We’re halfway through the legislative session now, and the House Ways and Means committee finally began moving some tax reform bills Monday. As anticipated, the preferred plan is a package of bills authored by Representative Barry Ivey (R-Baton Rouge).
“The goal of my package is to broaden the base and lower the rates, create a flat tax for business and personal income tax, create stability within our tax policy and also help improve the overall business tax climate in Louisiana,” Ivey said, as he presented the group of 11 bills, linked together with amendments.
Under Ivey's individual income tax plan, for example, the tax rate would be 4 percent for all, instead of the current 2-4-6 percentages. The personal deduction would increase from $4500 to $12,500, and the earned income credit would double. Corporate income would be taxed at a flat 6.5 percent, and the franchise tax would be repealed.
“Is it your goal to solve the fiscal cliff problem that we’re dealing with, or would it be more or less revenue neutral?” New Roads Democrat Major Thibaut asked.
“I’m not driven by how much revenue the bills generate,” Ivey replied. “My whole effort has been to look at this from a pure tax policy standpoint – how can we make Louisiana more competitive? – understanding we have to pay the bills, as well.”
Ivey's complete package is now headed to the House floor. And today, Ways and Means will vote on the various proposals for sales tax reform, as well as considering Kenny Havard's “business tax” measure, described as a hybrid of gross receipts tax and conventional income tax.
The full Senate did some tax reform work Monday, as well, attempting to minimizing next year’s drop off the fiscal cliff.
“This is one of several bills that begins the process of sunsetting a variety of credits and exemptions,” New Orleans Senator J.P. Morrell told the upper chamber.
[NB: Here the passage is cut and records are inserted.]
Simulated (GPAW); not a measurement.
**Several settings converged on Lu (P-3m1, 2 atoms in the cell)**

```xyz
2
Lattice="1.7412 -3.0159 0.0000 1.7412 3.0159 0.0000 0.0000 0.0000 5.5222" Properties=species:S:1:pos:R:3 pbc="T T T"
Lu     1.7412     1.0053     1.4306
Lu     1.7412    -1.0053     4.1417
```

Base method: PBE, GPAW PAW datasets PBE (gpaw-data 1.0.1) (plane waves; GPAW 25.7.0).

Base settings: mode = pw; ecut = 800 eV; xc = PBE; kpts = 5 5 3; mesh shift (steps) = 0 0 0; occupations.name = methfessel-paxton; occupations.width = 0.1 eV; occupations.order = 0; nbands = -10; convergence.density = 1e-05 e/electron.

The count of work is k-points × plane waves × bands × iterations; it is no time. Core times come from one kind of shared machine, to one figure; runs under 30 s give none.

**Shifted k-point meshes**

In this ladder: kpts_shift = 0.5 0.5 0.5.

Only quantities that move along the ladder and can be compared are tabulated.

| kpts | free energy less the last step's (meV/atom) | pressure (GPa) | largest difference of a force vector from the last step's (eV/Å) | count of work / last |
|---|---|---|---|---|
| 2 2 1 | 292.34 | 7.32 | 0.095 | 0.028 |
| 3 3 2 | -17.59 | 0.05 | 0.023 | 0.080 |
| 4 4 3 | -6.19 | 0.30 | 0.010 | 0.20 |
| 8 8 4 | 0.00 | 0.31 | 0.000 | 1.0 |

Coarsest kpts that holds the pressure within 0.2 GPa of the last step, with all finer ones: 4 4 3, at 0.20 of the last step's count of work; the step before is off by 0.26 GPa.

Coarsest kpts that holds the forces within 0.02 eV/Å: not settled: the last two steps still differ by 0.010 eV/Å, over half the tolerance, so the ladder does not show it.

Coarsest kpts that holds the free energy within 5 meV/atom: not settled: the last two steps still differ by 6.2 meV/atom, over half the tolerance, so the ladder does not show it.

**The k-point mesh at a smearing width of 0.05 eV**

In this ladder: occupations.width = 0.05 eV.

He had mixed results for his reform measures: one approved, one defeated and one returned to the calendar. But the full Senate did okay Alexandria Senator Jay Luneau’s bill to make some of the temporary reductions to income and corporate tax credits permanent. Taken together, the tax reform bills approved by the Senate Monday will save the state an estimated $40-million.
This afternoon, the full Senate will debate and vote on another batch of bills to delete some tax credits and exemptions.